Plaza History

The seed for this plaza was planted in 1995 when my husband purchased a paver for our home town memorial in Brillion, Wisconsin. We researched many sites throughout the Midwest and decided that if Brillion, population 2800, could have a memorial; Schertz, population 35,000 (at that time), certainly needed a memorial.
Our good friend, Mayor Earl Sawyer went with me to visit the current Mayor Hal Baldwin in April 2010 to see if Schertz could help us with a piece of land. This is the site we chose.

Mr. Eric White said he’d start us out with $10,000.00, council approved our efforts and we began our plans under the auspices of the VFW Post 8315. They agreed to sponsor us under their 501(c)3 plan so that we could raise tax free money. At first our committee met over breakfasts in various restaurants. In 2011 we became more formal and have had meetings every two weeks. Our membership changed and because we were building on city land, our sponsorship changed to the Parks and Recreation Foundation of Schertz.

As we raised more money, we could add more construction to the site. Different contractors helped us with donations of material and labor. GVEC granted us one of their Round-Up grants of $20,000.00 so we could purchase the granite monuments. The Information Technology Department of the city built our website, (www.veteransplaza.org), and people could see which items were needed to be purchased. That list was purchased by very patriotic people. Our committee has been blessed with the knowledge of professional engineers in Ramon Cook and Larry Dublin and by a professional landscape architect, Byron Nichols, who helped with our design idea for this plaza. They truly have done yeoman’s work helping us bring this plaza to fruition. Memorials have been donated and other people have contributed money, materials, and labor. The results are what you see.

We have included a paver for Rosie the Riveter and we have two sketches of “Kilroy Was Here” hidden on the premises. That sketch spread throughout our military like wildfire. In WWII, the GI’s made sure it went all over the world. It has become a symbol to them and is still used. One of our snipers sprayed it on the walls of Osama Bin Laden’s compound as they were leaving.
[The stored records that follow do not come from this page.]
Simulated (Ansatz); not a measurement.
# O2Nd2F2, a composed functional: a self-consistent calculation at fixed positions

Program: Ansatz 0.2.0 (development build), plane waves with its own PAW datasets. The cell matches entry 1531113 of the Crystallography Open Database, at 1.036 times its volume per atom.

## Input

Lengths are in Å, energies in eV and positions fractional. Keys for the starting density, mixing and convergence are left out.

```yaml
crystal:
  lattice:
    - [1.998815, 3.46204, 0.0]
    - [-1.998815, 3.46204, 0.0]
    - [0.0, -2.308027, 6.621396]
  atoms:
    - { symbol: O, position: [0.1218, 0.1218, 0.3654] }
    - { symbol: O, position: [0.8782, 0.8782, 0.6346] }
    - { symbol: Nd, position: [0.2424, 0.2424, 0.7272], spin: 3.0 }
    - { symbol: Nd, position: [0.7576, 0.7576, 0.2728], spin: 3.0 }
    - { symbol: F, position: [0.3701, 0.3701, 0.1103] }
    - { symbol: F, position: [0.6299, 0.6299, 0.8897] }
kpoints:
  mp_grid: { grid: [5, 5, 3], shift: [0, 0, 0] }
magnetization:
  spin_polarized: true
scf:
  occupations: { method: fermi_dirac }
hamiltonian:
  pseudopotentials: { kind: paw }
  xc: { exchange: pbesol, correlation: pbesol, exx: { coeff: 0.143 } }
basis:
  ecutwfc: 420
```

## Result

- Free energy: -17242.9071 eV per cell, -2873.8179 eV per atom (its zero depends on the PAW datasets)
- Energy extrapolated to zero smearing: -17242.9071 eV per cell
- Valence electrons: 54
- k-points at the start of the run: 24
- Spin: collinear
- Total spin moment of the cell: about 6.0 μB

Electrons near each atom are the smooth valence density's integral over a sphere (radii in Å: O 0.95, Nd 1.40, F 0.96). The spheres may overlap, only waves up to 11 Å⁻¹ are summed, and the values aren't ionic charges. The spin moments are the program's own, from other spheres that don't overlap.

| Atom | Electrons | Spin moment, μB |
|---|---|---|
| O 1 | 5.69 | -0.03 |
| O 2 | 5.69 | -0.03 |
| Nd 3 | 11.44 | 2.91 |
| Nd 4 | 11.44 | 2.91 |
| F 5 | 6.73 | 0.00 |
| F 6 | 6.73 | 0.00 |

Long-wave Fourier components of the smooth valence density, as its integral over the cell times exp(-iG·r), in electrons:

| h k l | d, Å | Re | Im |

We hope that you have time to check out the plaza, read the plaques inside and realize that we are not yet finished. The purchase of pavers will be an ongoing process, carried on by the city. We received extra help from city labor but we did not have to come to the tax payers for any money for the plaza. We have always been a “Can Do” city and this was a “Can Do” project. We have infused a lot of dedication, energy, labor, and love into this respectful site for our veterans. We hope that you have found a place for pride, respect, honor and reflection for the contributions made to this country by our veterans. Please come often, filled with patriotic thoughts and use it for patriotic ceremonies. It is our gift to you.